When Michelle Obama begins her six-day trip to China on March 20, she’ll disembark with her two daughters and an unusual diplomatic asset: her 76-year-old mother, Marian Robinson. She lives with the Obamas in the White House—the first “first grandmother” to do so since Elvira “Minnie” Doud, Mamie Eisenhower’s mother, according to Grandparents.com, which tracks such things.
It’s an unusual arrangement in the US, where over-65-year-olds make up more than 35% of people living alone—but not in China, where migration patterns, cultural tradition and an early retirement age often makes grandparents the primary child care providers. Like many Chinese grandparents, as well as those in India and many other parts of Asia, Robinson spends much of her time caring for her granddaughters Sasha and Malia, including taking them to school, going to school functions, helping with homework, and babysitting.

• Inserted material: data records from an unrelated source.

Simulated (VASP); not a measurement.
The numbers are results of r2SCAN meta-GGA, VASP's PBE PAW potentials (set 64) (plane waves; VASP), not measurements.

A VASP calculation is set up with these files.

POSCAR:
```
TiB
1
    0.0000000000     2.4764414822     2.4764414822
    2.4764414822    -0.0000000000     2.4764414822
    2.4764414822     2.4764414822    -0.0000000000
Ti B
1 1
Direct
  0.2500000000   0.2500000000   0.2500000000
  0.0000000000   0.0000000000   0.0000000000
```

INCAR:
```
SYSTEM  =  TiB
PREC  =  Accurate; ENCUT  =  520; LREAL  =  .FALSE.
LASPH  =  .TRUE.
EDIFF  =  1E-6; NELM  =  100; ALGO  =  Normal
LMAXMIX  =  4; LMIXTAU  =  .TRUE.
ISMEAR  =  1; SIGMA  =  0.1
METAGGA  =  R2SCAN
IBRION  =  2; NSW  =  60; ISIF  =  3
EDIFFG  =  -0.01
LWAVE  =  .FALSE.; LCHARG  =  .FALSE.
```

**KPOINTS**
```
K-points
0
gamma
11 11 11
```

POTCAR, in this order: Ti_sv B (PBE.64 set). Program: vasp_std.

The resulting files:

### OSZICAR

Robinson retired from her job as a bank secretary to play the same role for her daughter and son-in-law when they were on the campaign trail. But her inclusion in the China trip seems to be about diplomacy, not convenience.
The Obamas “understand the significance as well of family and of three generations of family traveling together, which I think the Chinese will appreciate, and will appreciate the ties and the bonds that the Obama family have with one another across generations,” Tina Tchen, the US first lady’s chief-of-staff, told reporters ahead of the trip.
Obama’s trip comes as fears about China’s economy mount, the country flexes its muscles in disputed areas of the South China Sea and continues to crack down on dissenting voices on the internet and activists. But none of these will be topics on the trip, officials say, describing it instead as a way to spread the “power of American values,” and the importance of education. She won’t meet with Chinese president Xi Jinping, but will visit with his wife Peng Liyuan, visit schools and tourist highlights and eat lunch at a Tibetan restaurant.
China’s state media are certainly enthusiastic about the three generations of visitors, including Robinson in previews of the trip, like this one from China Daily:
Ahead of the trip, Chinese media are also zeroing on the two first ladies’ taste in clothes, which some feel is sympatico. So far, Robinson’s fashion sense has evaded scrutiny.